RPN really excels when chaining calculations, and in fact promotes thinking like this instead of setting up formal expressions to be evaluated left to right. For example, you want to drive a small LED at 2mA, so you have a simple BJT: 12V supply, a resistor, the LED, and a BJT - and you just want a ballpark figure for Ib so you can size a resistor for it to interface to a 3.3V CMOS output.
So you start with the supply voltage 12V.
Subtract Vce(sat) for the transistor, say 0.25V.
Subtract Vf for the LED. Now you're left with the voltage over R.

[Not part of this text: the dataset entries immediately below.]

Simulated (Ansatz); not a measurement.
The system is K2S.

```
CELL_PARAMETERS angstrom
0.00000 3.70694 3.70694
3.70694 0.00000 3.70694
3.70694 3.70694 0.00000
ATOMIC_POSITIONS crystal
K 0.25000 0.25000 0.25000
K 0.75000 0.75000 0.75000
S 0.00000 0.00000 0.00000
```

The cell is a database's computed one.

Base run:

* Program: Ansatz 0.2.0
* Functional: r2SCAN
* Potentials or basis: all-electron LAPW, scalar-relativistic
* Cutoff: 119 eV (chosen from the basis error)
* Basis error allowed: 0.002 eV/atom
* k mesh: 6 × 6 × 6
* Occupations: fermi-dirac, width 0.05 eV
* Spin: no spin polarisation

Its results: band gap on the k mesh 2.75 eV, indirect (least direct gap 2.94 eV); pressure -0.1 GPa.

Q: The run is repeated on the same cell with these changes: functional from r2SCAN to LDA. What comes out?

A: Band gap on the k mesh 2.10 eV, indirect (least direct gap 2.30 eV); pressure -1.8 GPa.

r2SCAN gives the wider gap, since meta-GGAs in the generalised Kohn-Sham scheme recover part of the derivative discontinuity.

Hmm, maybe we should also check the power dissipation of R?
So DUP it on the stack.
Divide the voltage on the stack by R, now we have Ic.
Calculate the power dissipation: dup, over, *, swap; now we have it in Y and Ic in X
Approximate Ie = Ic, and divide by min current gain for the BJT
Now we need the base resistor voltage: 3.3V, subtract 0.65 for Vbe
Divide this by the current in Y: swap, divide
Now we have the base resistor resistance in X, and the current limiting resistor dissipation in Y
As a result of doing this, you will have implicitly sanity checked every single step of the way.
No pen and paper needed to sit and write up expressions to type in on the calculator. In addition to the transcription stage you only get very limited partial results out of algebraic calculators.